I have to admit, I was wrong. About this time last year, I learned that JT Kenney, the hardcore tournament grinder from Palm Bay, Fla., was going to hang up his sticks and move to the broadcast booth, a new “celebrity commentator” for Major League Fishing.
My first assumption was Kenney was in it for the money. Well, the reliable, weekly paycheck kind of money. From there, I figured he’d quit within a year, once the phony-baloney television producers got ahold of him and made him cut his hair and clean up his act. If nothing else, Kenney would certainly change his cheerful opinion of the whole scenario once he watched a few of his bass buddies win a hundred grand while he pressed his khakis.
But I was wrong.
“Dude, I freakin’ love it.”
So was the outburst that started my interview with Kenney, explaining his continued joy for the job. I was surprised, really, to learn that Kenney is still competing in a half-dozen tournaments a year, with plans again this season to fish the Northern FLW Series events. And I was stunned when I heard that he misses no aspect of the big leagues.

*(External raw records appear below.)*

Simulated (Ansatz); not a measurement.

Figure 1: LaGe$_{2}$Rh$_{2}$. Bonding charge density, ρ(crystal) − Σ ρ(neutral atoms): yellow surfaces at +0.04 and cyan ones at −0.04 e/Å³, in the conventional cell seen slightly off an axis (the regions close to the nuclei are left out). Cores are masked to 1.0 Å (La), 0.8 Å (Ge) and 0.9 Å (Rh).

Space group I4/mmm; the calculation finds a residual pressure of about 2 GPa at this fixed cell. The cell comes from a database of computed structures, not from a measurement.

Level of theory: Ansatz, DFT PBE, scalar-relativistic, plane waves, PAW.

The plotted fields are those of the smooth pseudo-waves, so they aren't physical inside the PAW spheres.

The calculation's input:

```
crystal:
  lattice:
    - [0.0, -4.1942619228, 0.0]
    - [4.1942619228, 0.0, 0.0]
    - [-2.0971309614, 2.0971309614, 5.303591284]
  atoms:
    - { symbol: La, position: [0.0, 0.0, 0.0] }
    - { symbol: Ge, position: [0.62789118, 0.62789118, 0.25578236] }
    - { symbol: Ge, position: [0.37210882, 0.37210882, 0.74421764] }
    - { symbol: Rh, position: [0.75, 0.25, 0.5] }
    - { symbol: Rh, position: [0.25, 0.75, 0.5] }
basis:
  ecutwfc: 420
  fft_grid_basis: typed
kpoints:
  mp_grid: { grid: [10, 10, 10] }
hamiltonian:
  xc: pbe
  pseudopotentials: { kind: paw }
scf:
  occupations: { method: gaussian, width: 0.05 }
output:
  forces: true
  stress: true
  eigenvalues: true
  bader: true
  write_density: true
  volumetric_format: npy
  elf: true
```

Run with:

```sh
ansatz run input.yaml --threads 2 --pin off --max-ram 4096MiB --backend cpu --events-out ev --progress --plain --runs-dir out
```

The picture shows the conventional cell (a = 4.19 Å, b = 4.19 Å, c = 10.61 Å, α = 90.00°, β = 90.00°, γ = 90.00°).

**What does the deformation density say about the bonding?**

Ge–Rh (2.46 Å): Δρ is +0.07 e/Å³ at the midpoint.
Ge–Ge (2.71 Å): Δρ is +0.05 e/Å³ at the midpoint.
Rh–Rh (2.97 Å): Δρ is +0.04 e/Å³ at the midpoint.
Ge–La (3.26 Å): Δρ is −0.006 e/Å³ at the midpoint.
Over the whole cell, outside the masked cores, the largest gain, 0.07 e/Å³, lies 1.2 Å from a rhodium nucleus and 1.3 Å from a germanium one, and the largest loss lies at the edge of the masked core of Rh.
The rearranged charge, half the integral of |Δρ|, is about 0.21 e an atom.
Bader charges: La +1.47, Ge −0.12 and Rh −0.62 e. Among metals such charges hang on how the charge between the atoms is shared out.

“There is no part of me that wants to go back to tour-level competition.”
Maybe he wasn’t being transparent. Certainly, there had to be some aspect of the life that he missed. I know I do, and I was never as involved, or established, as the18-year veteran.
I quizzed Kenney more about the opportunities for anglers today and the instant celebrity status for those with more Instagram credentials than tournament wins. That had to make him envious, I assumed. It seems so easy to rise to the top compared to when he first started competition.
“The opportunities are immense. A guy can make a better living than when I was in it. But I was never about the celebrity thing. I just wanted to make enough money to go saltwater fishing,” Kenney asserted.
What about the workload? Didn’t he miss planning his own schedule?
“I’ve always been busy. The last four or five years, when I wasn’t fishing, I was doing social media work. That’s what I learned to do.”
Kenney confirmed that his broadcast duties cover about 100 days a year, including travel, and there’s no stipulation for extra-hours or appearances, something Kenney’s never been gung-ho about, to be frank.
This year will find Kenney broadcasting the BPT, as usual, along with a handful of days of FLW programming. In addition, all work will be done in a Tulsa, Okla. studio, rather than on-site, something Kenney won’t argue with.
“I won’t have to be freezing my ass off on that stage” he added.
Another change will come in the TV show focus. Whether they’ve announced it yet or not, according to Kenney, Major League Fishing plans to bring more televised focus to the winning tactics and patterns of the pros rather than the constant fish catches of previous seasons.
Perhaps the producers read my column, or listen to all of you, or both – in any case, they’re hearing our complaints about the endless dink-fests and changing formatting to match. I, for one, welcome the idea of learning a bit more about catching fish rather than just watching it happen.
In the long run, Kenney is slightly concerned with being logistically separated from the action. “Not being able to feel the conditions (say, the wind or humidity of the day) might be a slight downfall.” But he continues to understand his role.
“I’m not an expert. I’m the mediator" translating the action on the water to the less-experienced viewer.
To sum up, Kenney believes the revised BPT television product will be a lot better for tips and techniques, as demanded by most bassers. He adds that any tour-related anarchy or division, although polarized by the fans, is really a non-issue for the competitors who just, really, want to compete. Finally, Kenney believes the overall industry shake-up was a thing of necessity, and that, in the long run, any and all tournament leagues will benefit, as will the anglers involved.
But he’s not consumed by his absence, as I had once believed. And he has no plans to shake things up.
“I’m in a good place; I literally love what I’m doing. I’ve never yet had a day when I woke up and thought man, I don’t feel like going. When I fished the tour, I had a lot of those days.”
Regardless, Kenney always kept his chin up.
Funny how things work out when you do.
(Joe Balog is the often-outspoken owner of Millennium Promotions, Inc., an agency operating in the fishing and hunting industries. A former Bassmaster Open and EverStart Championship winner, he's best known for his big-water innovations and hardcore fishing style. He's a popular seminar speaker, product designer and author, and is considered one of the most influential smallmouth fishermen of modern times.)